Hi Simon and all,
I have followed some of the work of the Polar Yacht Guide participants and their suggestions and believe their work to be important for recreational sailors well beyond those who choose to venture in the higher latitudes.
In sheer numbers, sailing to the higher lats is on the increase (as has sailing/cruising overall), but is still a very small percentage of the total recreational cruising miles. The PYG reports most vessels are well prepared and manned with competent crew and who carry their cruising goals to a successful completion. However, the PYG’s work is, in part, stimulated by the number of exceptions to those vessels that are well prepared and with competent crew: those that have needed SAR assistance and whose difficulties have threatened the environment. (This variance is also reflected in the broader cruising community.)
Now, any vessel venturing anywhere, day sailing to expedition cruising, may encounter bad luck in any of its various manifestations and need assistance. That said, at some point, reasonable sailors can look at a boat’s preparation and the skipper/crew experience and be clear that their plans are not wise: that they are inviting disaster to be planning to “go out there and do that”.
The PYG, as I understand it, wishes to generate a guide for recreational polar expeditions as a way of educating those intending to sail Polar waters (and thereby making less likely ill prepared vessels and crew.) An alternative is to (possibly) have the commercial shipping regulatory agency, The International Maritime Organization, extend their purview into the recreational area.
However, the PYG work reflects a wider concern that I have written about: that there are too many ill prepared vessels and crews going to sea. A SAR call-out, even in the best of times, always entails some possibility of accident and injury to crew, not to mention expense. And the best of times is rarely when there is a call-out. It seems predictable, over time, that some SAR crew member will endure a serious injury or death trying to assist a vessel that, upon later examination, should in no way have been “out there” in the first place. This scenario, tragic for the crew, is problematic for us recreational sailors as it invites what the PYG describes so accurately: the “creeping extension of mandatory power” by agencies possibly (probably) far removed from the interests and realities of cruising sailors.

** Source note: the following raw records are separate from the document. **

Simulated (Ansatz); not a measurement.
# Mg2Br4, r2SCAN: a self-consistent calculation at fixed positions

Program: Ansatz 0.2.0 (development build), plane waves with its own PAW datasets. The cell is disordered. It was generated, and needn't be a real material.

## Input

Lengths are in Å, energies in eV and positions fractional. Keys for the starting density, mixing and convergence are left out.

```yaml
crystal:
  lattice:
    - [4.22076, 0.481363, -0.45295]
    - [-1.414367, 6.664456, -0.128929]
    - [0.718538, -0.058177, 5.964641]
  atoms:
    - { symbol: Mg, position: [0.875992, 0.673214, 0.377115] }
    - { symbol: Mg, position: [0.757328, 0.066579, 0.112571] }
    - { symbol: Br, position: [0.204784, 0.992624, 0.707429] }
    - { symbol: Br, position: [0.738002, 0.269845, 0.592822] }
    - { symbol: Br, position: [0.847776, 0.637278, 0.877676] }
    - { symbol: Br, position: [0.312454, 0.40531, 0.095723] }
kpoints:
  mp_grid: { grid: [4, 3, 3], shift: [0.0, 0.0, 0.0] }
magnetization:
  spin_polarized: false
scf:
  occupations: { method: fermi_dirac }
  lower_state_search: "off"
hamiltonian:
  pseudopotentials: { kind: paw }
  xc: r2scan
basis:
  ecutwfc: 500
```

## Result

I have written about this concern in various venues over the years where I called for the recreational boating community to develop some sort of self-regulatory procedures before it is foisted upon us by some outside agency. The PYG’s work seems to be a great start toward setting up a model that might be emulated by the broader recreational boating community. I believe it is in our interest to find a way to self-regulate our recreational cruising activities: to keep any oversight “in house”. This may entail generating guidelines (such as PYG is developing) and to encourage vessels, skipper and crew to embrace the guidelines and finding a way to respectfully discourage ill prepared vessels and in-experienced skippers/crew from departing and from putting themselves and others in danger.
One of the joys and appeal, for me, of our sport is the degree with which I am on my own with minimal outside oversight or interference. I am loathe to put that in jeopardy.